This is Jessica. During a discussion recently a collaborator expressed a fact about differential privacy that I think captures what is fundamentally difficult about getting data analysts to accept it. The fact is:
If you can describe a small set of queries that capture what you fundamentally care about, designing the differentially private mechanism for that set will be much more efficient than any mechanism that tries to give data that allows you to do a wider set of queries.
Given that every query leaks information, and you can avoid some leakage by designing the privacy mechanism to account for the structure of the queries (e.g. where outputs can be expected to correlate), it will always be to your advantage to have information on the analyst’s priorities. This creates a design problem: how do we get the analyst to give you their preferences over what’s important so you can give them the most efficient privacy mechanism?
This aspect of differential privacy can seem at odds with all the wisdom around the value of exploring the data to identify how to best analyze it. This older slide deck from Wasserstein describes a cultural divide that crops up, where many statisticians would much prefer a sanitized database where they can issue whatever queries they want, but that’s not what the computer scientists have in mind.
I’ve generally leaned a bit more toward the side of statisticians than privacy researchers, in the sense of agreeing that its not trivial to expect people to be able to tell you about their highest priority queries before they see the data. But, taking the above fact as inherent to privacy protection, maybe we could instead see this as a feature of differential privacy, in that it could inspire new approaches to getting analysts to more efficiently arrive at and specify their interests or fundamental questions when doing interactive data analysis. In visualization research for instance, we’ve mostly shied away from thinking like mechanism designers who want to elicit analysts’ prior domain knowledge in order to recommend useful views to them (or maybe we equate “seeing data” with elicitation). The design mantras focus on simple defaults for how to show the observed data, like Provide an overview first, but offer details on demand, or Give them the ability to focus on certain data, but don’t let them lose the context. I don’t think these ideas are incongruent with getting analysts to provide information about what they are most interested in, but there’s a tendency to shoot for domain general, knowledge-agnostic tools where possible. Ideas like trying to elicit analysts’ priors or expectations can seem controversial (see, e.g., our discussion article on model checking as a theory for visualization).
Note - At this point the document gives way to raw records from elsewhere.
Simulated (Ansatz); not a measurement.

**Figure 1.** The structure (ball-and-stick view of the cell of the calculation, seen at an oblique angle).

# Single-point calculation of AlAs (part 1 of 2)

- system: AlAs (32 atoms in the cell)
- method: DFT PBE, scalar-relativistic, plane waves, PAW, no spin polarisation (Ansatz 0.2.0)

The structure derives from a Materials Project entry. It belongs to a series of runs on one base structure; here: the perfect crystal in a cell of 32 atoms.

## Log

Perhaps more importantly, there haven’t really been popular use cases where you couldn’t just see all the data, outside of the researcher degrees of freedom type examples discussed in science reform more generally. There have been some suggestions that popular visual analysis tools like Tableau might be p-hacking machines in a sense, by letting people make all sorts of comparisons, but it’s hard to find really compelling evidence that this is a major risk. So, maybe the awkward constraints differential privacy imposes are a blessing in disguise, and we’ll get more sustained attempts to elicit domain knowledge as an alternative to the “just let them click around until they find it” approach.